Round one goes to retired state worker who sued Treasurer over Energy Discrimination Elimination Act


An Oklahoma County Judge has ruled against dismissing a lawsuit against Oklahoma State Treasurer Todd Russ over his enforcement of the state’s controversial Energy Discrimination Elimination Act of 2022.

District Judge Sheila Stinson denied the Treasurer’s request to dismiss the lawsuit filed last fall (CV-2023-3021) by Don Keenan, a former President of the Oklahoma Public Employees Association.

“Defendant’s motion to dismiss is denied,” wrote the Judge in her Feb. 27, 2024 ruling.

She rejected the Treasurer’s arguments that the suit by the retired state worker should be dismissed because he did not have legal standing and was not harmed by enforcement of the act created to prevent financial discrimination against Oklahoma’s oil and gas industry.

Keenan filed the suit on behalf of the OPEA after the Treasurer enforced the act and banned several firms from handling state pensions and retirement systems. But Treasurer Russ maintained Keenan was not harmed by enforcement of the act and still receied a “fixed payment each month, and the payments do not fluctuate with the value of the plan or because of the plan fudicuaries’ good or bad investment decisions.”

In his suit, Keenan contended the Treasurer was in essence “using pension funds for political warfare.” He also claimed the law was unconstitutional because it violates the state’s prohibition of special laws.
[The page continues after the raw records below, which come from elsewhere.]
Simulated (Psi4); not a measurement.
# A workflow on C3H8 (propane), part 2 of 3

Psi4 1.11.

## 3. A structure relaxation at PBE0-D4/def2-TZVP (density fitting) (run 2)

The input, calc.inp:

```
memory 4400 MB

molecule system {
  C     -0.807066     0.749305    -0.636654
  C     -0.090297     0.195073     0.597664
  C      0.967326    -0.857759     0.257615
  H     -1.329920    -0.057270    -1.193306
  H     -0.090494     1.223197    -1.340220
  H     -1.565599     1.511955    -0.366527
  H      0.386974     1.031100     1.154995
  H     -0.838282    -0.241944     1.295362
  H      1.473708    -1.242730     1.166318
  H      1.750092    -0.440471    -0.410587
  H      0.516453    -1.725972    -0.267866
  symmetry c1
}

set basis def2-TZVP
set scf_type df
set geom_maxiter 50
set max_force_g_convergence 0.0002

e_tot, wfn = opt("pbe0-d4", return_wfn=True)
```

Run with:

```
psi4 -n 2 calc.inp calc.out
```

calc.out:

Earlier this week, the Act was also targeted by the Oklahoma Rural Association which cited a study by a University of Central Oklahoma professor who claimed the Act was harming the state economically. As OK Energy Today reported, the ORA noted that cities and towns across the state had $185 million in additional expenses because of the Act.

“It is clear that the EDEA has caused an unnecessary increase in municipal borrowing rates, increasing costs, harming taxpayers, and resulting in municipalities paying more for less or canceling projects altogether. These unintended consequences are causing significant harm to Oklahoma communities and our economy,” said study author Dr. Travis Roach.